TryHackMe\Cyber Defense\ZeroLogon\Secura Whitepaper
A python PoC is also one of the requirements which will be a PoC provided by
Secura. I'm not a programmer nor do I care to learn programming too indepth, but
one of the foundations of information security is to be able to read code! Which
is why review of a python PoC is perfect in this instance.
The vulnerability exists due to poor implementation of cryptography regarding
the use of a hard-coded IV. Typically if the IV is hard-coded or can be guessed
then that reveals an attack surface for the bad guys, which is exactly what this
case is. MS-NRPC is a protocol that authenticates user & machine accounts for
AD (Active Directory), so authentication between client and user is important.

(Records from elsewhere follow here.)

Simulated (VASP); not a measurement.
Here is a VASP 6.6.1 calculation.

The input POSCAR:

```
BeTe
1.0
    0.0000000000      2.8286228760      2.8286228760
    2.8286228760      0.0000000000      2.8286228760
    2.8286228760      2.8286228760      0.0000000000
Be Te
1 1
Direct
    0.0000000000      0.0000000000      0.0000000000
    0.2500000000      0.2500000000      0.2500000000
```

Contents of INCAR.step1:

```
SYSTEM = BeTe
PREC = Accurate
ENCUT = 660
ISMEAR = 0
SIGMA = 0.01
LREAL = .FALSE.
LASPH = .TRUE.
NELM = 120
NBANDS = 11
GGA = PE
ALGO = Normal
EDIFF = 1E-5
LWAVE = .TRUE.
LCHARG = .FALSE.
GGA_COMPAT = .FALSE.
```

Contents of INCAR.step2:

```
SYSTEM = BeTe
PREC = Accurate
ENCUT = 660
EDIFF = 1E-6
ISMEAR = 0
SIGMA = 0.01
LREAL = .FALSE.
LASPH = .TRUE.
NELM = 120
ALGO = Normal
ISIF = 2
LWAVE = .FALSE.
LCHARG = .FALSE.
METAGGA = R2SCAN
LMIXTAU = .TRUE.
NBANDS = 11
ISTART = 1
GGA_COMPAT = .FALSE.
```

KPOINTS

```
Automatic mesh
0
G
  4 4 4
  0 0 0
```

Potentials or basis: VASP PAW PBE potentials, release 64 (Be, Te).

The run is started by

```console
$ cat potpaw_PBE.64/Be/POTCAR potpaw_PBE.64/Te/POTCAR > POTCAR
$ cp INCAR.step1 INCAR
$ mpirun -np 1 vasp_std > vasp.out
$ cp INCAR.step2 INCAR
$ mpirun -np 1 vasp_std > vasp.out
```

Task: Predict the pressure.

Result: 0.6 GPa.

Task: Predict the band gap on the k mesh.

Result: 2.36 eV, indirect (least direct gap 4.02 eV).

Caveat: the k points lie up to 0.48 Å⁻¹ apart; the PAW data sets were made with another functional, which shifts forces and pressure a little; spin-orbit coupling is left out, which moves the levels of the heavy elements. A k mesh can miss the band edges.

It's important to note that there is no limit to account logon attempts here
because we try to log into a machine account which has a really long password
and thus the guys at Microsoft thought noone would bruteforce it anyways so why
put a limit to it.
---[ aes_cfb8.py ]---
iv = b"\x00" * 16
def encrypt(bs: bytes, key: bytes) -> bytes:
cipher = AES.new(key, AES.MODE_ECB)
res = list(iv + bs)
iv_len = len(iv)
for i in range(len(bs)):
res[iv_len + i] = cipher.encrypt(
bytes(res[i:i+iv_len]))[0] ^ res[iv_len + i]
return bytes(res[iv_len:])
The encryption algorithm used by Microsoft for MS-NRPC is AES-CFB8 which is not
a bad encryption algorithm by any means. But if you notice the first line, the
IV (Init. Vector) is hardcoded and all set to 0's, exactly done by Microsoft.
Steps: NetrServerReqChallenge [Client -> Server]
Server Challenge [Server -> Client]
NetrServerAuthenticate3 [Client -> Server]
Compute+Compare Values [Server -> Client]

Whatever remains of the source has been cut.